Patrick Gibbs speaks with Frank Mosley and Hugo De Sousa, the Co-directors of the 2022 Slamdance short film The Event.

The Event is A Short Film You’ll Want To Make Time To Watch

Slamdance

Vince and Jack are roommates and best friends who have never had anything come between them … until The Event.

One night Vince wakes Jack up because Vince is having an existential crisis. He can’t eat, he can’t sleep, and he needs Jack to answer perhaps the most important of life’s questions right that very moment:  “Why haven’t you watched my short film yet?” Frank Mosley and Hugo De Sousa co-directed the comedy short The Event, written by De Sousa and making its world premiere at Slamdance 2022. Though De Souza and Mosely each have experience directing short films, The Event is their first collaboration. 
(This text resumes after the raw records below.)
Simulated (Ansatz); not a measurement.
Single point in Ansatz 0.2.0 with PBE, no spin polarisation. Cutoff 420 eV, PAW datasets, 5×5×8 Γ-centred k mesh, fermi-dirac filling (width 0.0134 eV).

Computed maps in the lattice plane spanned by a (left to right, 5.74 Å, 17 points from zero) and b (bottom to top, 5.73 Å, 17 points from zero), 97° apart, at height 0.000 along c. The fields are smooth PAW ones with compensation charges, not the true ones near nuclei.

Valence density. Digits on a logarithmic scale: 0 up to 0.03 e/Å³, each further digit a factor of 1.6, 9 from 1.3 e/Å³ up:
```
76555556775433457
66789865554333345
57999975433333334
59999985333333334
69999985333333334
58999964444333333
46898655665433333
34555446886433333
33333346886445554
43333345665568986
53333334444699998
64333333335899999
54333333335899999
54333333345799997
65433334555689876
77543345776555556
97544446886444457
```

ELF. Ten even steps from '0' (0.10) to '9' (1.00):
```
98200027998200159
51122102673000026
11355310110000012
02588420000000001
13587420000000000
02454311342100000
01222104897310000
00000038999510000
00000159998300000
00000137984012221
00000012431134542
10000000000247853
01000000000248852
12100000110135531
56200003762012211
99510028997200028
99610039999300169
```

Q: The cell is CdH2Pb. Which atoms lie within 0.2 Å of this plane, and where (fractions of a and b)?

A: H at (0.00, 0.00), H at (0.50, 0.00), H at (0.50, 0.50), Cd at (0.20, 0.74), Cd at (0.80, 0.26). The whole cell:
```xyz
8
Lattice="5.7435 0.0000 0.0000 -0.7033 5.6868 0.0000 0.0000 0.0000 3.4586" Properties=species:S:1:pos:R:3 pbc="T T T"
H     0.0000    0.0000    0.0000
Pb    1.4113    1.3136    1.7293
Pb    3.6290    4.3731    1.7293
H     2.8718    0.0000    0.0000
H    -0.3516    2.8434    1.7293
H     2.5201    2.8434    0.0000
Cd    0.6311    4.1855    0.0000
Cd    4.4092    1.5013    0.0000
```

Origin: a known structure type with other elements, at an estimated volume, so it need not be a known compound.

De Sousa, a 32-year-old who has lived in Los Angeles most of his life but originally hails from Portugal, had been a fan of Mosely’s work since he saw the latter’s short film, Parthenon, which played at Slamdance 2016 and had wanted to work with Mosley ever since. Meanwhile, Mosley, a 38-year-old, Texas-to-LA transplant, had seen De Sousa act in a film called Everything in The End, which was written and directed by a mutual friend, Mylissa Fitzsimmons. Mosley was quite taken with the performance and wanted to work with De Sousa as an actor, but it wasn’t until a little over a year ago that the two men actually met when Fitzsimmons asked them both to take part in a table read for a script over Zoom.  


“Mosley was quite taken with the performance and wanted to work with De Sousa as an actor …”

“After the zoom meeting, I reached out to him and we started talking,” De Sousa says. The two hit it off quickly, swapping links and watching each other’s work. De Sousa started pitching Mosely a new idea every week until finally, he hit upon the concept of two roommates divided by the issue of why one won’t make time to watch the other’s short film. “I just couldn’t stop laughing,” Mosley says. “It was like, ‘That’s it!’ It was magic.” The concept behind The Event is a universal one for any fledgling filmmaker:  You pour hours upon hours of blood, sweat and tears put into a film and you think you just might have something special, but talking anyone into sitting down and viewing the finished product can be more difficult than making the movie itself.

“It’s a theme,” De Sousa says. “It’s impossible to convince strangers to watch your stuff, but what’s funny to me it’s that it’s also impossible to convince people that love you, that really want to support you, to watch your stuff because they can watch anything.” De Souza believes that particularly in the streaming age, when the average person’s access to on-demand content of every conceivable type is readily available, the struggle a filmmaker faces in trying to get friends and family to watch their movie is more difficult than ever. “They can watch literally any film ever created,” De Sousa says, “so even though they want to support you and they really love you, somehow it’s hard to find the time. I think both Frank and I have been on both sides of that argument.”

The trick behind making The Event’s comedy work was to play it straight,  “treating this ridiculous subject like it’s life or death,” Mosely says. De Sousa’s hilariously earnest performance and flawless sense of timing, turning every line of the clever dialogue into comedy gold. Mosely, as the exasperated friend, gets his biggest laughs from what he doesn’t say, making each defensive and befuddled facial expression speak volumes.


“It’s impossible to convince strangers to watch your stuff, but what’s funny to me it’s that it’s also impossible to convince people that love you, that really want to support you, to watch your stuff because they can watch anything.”

The Event may be the first film that Mosely and De Sousa made together, but it won’t be the last. “We just wrapped a new short two weekends ago,” Mosley confirms, until De Sousa jumps in to correct him, insisting that it was only one weekend ago, and Jack and Vince’s dynamic is immediately apparent in their real personalities. They sincerely are each other’s biggest fans, and Mosley promises that the new film, which he describes as a “hilarious one-man show” starring De Sousa, will be an “Event” all its own.